Sol Lewitt went tets up and Jerry Saltz takes a moment to let us know. There is the usual he was a great artist stuff - but what I find interesting is Jerry's not so subtle dig at the contemporary art world. "To his credit and detriment, LeWitt was the number one jewel in the Conceptual-Minimalist crown -- the best of a good thing that started a long time ago, just kept going and now has gone stale. Call it Installationism, our equivalent of the French Academy; in this ism institutions fill exhibition halls, atriums, corridors and stairwells with permanent or provisional arrangements that everyone agrees are works of art but pretends are radical and revolutionary, all the same. Like the old academy, the new academy has kept mediocre artists busy, boardmembers happy and audiences from getting bored." Poor old Sol. But Jerry makes the point that Sol was the best of the bunch, the top banana, the big cheese, the head of lettuce, the big tomato and any other ridiculous food reference you can make. I happen to like Sol's writings, but I never warmed to the art. I always felt like it was too interior design, too pretty and meaningless, sort of like famous people on TV. Great to look at, but someone I would walk right past after meeting them. Hey isn't that so & so, yep now where's the food - and I'd head off to look at Dekooning.

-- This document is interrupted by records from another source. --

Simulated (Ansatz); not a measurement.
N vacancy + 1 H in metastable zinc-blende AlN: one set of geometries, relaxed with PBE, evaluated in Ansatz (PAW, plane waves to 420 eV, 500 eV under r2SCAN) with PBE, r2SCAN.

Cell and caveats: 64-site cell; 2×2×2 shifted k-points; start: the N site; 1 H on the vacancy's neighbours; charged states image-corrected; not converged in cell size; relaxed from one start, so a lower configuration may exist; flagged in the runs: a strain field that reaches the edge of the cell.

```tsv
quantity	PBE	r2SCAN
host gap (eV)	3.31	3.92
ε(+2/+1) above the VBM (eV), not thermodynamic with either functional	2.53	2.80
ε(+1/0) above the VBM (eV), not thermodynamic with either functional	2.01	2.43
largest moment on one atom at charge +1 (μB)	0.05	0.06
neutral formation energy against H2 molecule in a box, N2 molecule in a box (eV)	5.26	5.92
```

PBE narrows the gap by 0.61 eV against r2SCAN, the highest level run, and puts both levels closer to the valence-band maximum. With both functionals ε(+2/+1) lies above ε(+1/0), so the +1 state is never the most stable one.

Sol Lewitt was an iconoclast - the last of a generation intent on making something new and revolutionary - but as Jerry implies in his article - once that generation achieved the power - they did nothing with it. It became an endless parade of the same stuff. From revolutionary to professional in one easy step. It is the same critique that Baudrillard made for the generation of 1968 and it holds true today in our lackluster world of POMO insidiousness.
Did Sol approve? Who knows? But he did leave a legacy of thought that we should understand and use!